The Agony Of Moving To Docker

Or: The One Where We Pulled Our Hair Out!

Posted by: Ben Cousins - Managing Director / 31 Jan 2021

In Computer Science, there are two types of people. Those who use bare metal and those who virtualise. Until now, we’ve been virtualising using VMWare ESXi and running things on virtual servers, which has served us well. As we reach a point where we need to expand, we look for options that allow us to develop fast, and deploy fast.

As a SysAdmin, I had always considered myself capable of doing everything that I needed to. Right down to spending a majority of my time in a terminal.

A couple of years ago, I looked into automated deployments, and in that time we’ve gone from Gitlab to Github. Our deployment needs changed and we moved to Jenkins and Github.

Jenkins is a versatile piece of software - you can do just about anything you can think of on it. We are now building Docker Containers, deploying them to our Harbor instance, and then are using Jenkins to pull the containers.

Getting to this point was a bit rough. We ran into a few problems.

Certificate Valid For pfSense

Docker Login requires a valid certificate to log into a repository. Good, secure software. No issues there. But sometimes weird things happen when both your Jenkins instance and your Container Repository are on the same network. Building in one instance gave us this:

(Click or tap the image for full size)

Initially, we believed that the way that SSH works was to do a DNS lookup and try to connect to the external IP of the server. We didn’t account for the fact the external IP was the same as the firewall IP. What we think happened was that the firewall went “Oh, that’s my WAN IP, we’ll quietly not send that out”, and tried to redirect the traffic.

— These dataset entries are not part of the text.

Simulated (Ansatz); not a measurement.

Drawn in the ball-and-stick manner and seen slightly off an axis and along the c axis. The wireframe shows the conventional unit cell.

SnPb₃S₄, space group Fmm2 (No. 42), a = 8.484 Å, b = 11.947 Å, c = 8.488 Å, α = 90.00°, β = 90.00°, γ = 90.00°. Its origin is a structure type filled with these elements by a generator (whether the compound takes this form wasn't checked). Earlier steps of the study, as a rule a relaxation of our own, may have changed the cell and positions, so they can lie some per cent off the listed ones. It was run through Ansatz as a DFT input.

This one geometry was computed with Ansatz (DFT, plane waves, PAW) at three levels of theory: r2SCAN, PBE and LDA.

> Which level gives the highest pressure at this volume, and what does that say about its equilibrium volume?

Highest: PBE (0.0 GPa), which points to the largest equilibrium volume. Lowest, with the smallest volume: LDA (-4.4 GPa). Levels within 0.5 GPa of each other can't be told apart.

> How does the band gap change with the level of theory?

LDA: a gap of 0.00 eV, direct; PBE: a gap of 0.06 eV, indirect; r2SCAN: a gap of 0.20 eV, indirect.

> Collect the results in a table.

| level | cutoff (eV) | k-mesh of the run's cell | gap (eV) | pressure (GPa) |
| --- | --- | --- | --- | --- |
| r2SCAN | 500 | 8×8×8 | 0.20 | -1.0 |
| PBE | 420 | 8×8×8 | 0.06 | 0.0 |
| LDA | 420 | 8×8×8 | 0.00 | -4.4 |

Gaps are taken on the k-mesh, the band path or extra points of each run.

The way that firewalls work is like your home router, you forward ports on your WAN interface. If pfSense doesn’t push the traffic to the WAN interface, stupid things happen.

How We Fixed It

So, the way the network is set up, all HTTP and HTTPS traffic hits a reverse proxy configured on its own virtual server. This includes our Docker traffic. So instead of going through the WAN on pfSense, we set an /etc/hosts entry on the Jenkins server for the IP of the reverse proxy, and that fixed the issue. Basically, bypassing the middleman allowed us to push containers without pushing to the external internet, using the LetsEncrypt certificate that we would be using if we pushed to external, because our LetsEncrypt certificates are stored on the reverse proxy. Security, ahoy.

No Such Container

Docker is… interesting. And so is Bash.

We had been using a naming convention that included dashes. It turns out, Bash doesn’t like those. Or Jenkins doesn’t. Or something. I don’t know, I don’t care to find out. I spent a good few hours running builds and logged into the server because I thought I was going insane. That container definitely does exist and there aren’t any spelling errors.

How We Fixed It

So what happened? Not sure. We dropped the dash and it suddenly started working for us. Your mileage may vary, but that’s what worked for us.

Conclusion

Docker is a fantastic software, automation is hard. But oh so worth it. Everything is now configured to build as soon as a Github commit gets pushed, it’ll deploy automagically, and everyone will be happy. Including our clients.